SubGrab

Make Your Videos WCAG-Compliant: A Practical Transcript Guide

What WCAG 2.2 actually requires for video accessibility, and how to use transcripts to meet AA-level conformance without a six-figure budget.

If you publish video on a website your business legally has to make accessible — government, education, healthcare, finance, anything covered by the ADA, the European Accessibility Act, or the UK Public Sector Bodies Accessibility Regulations — you need to know which transcript and caption rules apply.

This guide covers the practical version: what WCAG 2.2 says, what's enforced, and how to actually meet the bar with SubGrab without hiring a transcription agency.

The Two WCAG Criteria You Need to Know

The Web Content Accessibility Guidelines (WCAG) 2.2, the standard most accessibility laws point to, has two video-specific success criteria at the AA level:

### 1.2.2 Captions (Prerecorded) — Level A

> Captions are provided for all prerecorded audio content in synchronized media.

In plain English: every video on your site that has speech or important sound needs captions. Not auto-generated YouTube captions — actual reviewed captions that include speaker identification and non-speech audio (e.g., "[door slams]", "[laughter]").

### 1.2.3 Audio Description or Media Alternative (Prerecorded) — Level A

> An alternative for time-based media or audio description of prerecorded video content is provided for synchronized media.

You either need (a) an audio description track that describes what's happening visually, or (b) a full text transcript that conveys the same information as the video.

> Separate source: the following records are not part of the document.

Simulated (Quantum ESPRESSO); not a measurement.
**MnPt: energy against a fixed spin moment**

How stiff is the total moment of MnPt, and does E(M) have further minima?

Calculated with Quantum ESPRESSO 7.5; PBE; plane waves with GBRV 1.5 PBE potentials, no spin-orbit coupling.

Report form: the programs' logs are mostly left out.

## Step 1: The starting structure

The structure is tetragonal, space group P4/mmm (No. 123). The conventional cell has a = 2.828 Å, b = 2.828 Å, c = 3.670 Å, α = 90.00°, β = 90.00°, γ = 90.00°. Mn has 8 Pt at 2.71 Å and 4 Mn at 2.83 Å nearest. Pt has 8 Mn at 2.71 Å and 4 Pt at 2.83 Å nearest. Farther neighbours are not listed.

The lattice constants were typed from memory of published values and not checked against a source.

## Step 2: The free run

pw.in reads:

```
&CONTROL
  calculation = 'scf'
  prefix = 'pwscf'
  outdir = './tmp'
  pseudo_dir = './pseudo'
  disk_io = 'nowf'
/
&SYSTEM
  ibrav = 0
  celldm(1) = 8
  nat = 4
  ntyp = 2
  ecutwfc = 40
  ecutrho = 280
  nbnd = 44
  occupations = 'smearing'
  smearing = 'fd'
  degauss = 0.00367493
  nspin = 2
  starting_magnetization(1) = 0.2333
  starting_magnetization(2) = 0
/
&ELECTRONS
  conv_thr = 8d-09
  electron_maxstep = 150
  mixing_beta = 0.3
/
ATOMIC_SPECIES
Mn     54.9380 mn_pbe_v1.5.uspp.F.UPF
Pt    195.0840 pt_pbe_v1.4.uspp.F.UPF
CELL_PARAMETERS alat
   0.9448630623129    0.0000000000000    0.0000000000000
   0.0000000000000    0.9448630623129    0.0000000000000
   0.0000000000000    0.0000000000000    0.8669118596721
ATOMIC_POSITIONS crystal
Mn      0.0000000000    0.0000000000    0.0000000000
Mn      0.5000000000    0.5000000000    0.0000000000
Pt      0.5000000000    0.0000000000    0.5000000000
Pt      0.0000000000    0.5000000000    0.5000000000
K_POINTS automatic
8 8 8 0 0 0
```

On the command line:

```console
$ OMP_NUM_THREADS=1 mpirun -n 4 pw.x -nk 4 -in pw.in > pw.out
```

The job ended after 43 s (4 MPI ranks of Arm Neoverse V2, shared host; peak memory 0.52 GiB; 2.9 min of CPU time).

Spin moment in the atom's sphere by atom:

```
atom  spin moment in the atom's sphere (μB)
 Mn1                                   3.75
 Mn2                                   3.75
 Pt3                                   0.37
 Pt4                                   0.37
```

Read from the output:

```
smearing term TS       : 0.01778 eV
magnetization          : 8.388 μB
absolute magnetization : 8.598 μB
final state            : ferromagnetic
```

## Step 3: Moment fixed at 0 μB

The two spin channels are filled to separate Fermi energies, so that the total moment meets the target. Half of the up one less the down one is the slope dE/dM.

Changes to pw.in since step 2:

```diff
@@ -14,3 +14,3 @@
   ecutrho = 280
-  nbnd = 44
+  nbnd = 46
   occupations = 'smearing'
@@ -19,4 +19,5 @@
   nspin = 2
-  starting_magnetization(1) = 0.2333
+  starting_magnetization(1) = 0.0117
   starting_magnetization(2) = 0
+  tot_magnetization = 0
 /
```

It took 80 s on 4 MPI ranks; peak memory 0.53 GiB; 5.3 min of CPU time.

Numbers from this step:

The transcript route is dramatically cheaper and faster. It also doubles as SEO content. This is where SubGrab earns its keep.

What Counts as a "Compliant" Transcript

WCAG's Understanding 1.2.3 document is specific. A compliant text alternative must include:

1. All spoken dialogue, with speaker identification when more than one person speaks

2. Important non-speech audio that contributes to meaning (sound effects, music cues with narrative significance)

3. Important visual information — what's happening on screen that isn't conveyed by the audio (charts, demonstrations, on-screen text, expressions)

4. A clear sequence so the reader experiences the same flow as the viewer

The first two come straight out of a SubGrab transcript. The third (visual descriptions) you have to add manually — but you only have to add it once, and it's far less work than generating audio descriptions or hiring a captioning service.

A Realistic Workflow

For a typical 10-minute corporate video:

1. Extract the transcript — paste the video URL into SubGrab, get a timestamped transcript in under a minute. Cost: 1 credit ($0.66 on the Starter pack, or 2 free credits on signup).

2. Add speaker labels — if your video has multiple speakers, edit the transcript to mark who's speaking. SubGrab's transcript export is plain text or SRT, so this is fast in any text editor.

3. Add non-speech audio cues — listen back once and bracket important sound effects: "[applause]", "[chart appears showing 40% growth]".

4. Add visual descriptions — add bracketed descriptions for anything important that's purely visual: "[Speaker holds up Product X box]", "[On-screen text: $2.1M raised]".

5. Publish the transcript on the page that hosts the video, in a <details> element or below the player. Search engines will index it.

6. Upload the SRT as captions to whichever platform hosts the video.

The whole flow for a 10-minute video takes about 30 minutes the first time, less once you have a template.

The Common Mistakes That Fail an Audit

In our experience helping users prepare for accessibility audits, these are what auditors flag most often:

  • Auto-generated captions used as-is. YouTube and Vimeo auto-captions don't include speaker IDs or sound cues, and they're typically only ~85% accurate on conversational speech. They fail 1.2.2 on the spot.
  • Transcript hidden behind a "Show transcript" button that doesn't have keyboard focus. The transcript has to be reachable by keyboard navigation.
  • Missing visual information. The most common transcript mistake — including all the dialogue but none of the on-screen demonstrations or charts.
  • No transcript at all on a page that has video. This is a 1.2.3 violation even if the video has captions.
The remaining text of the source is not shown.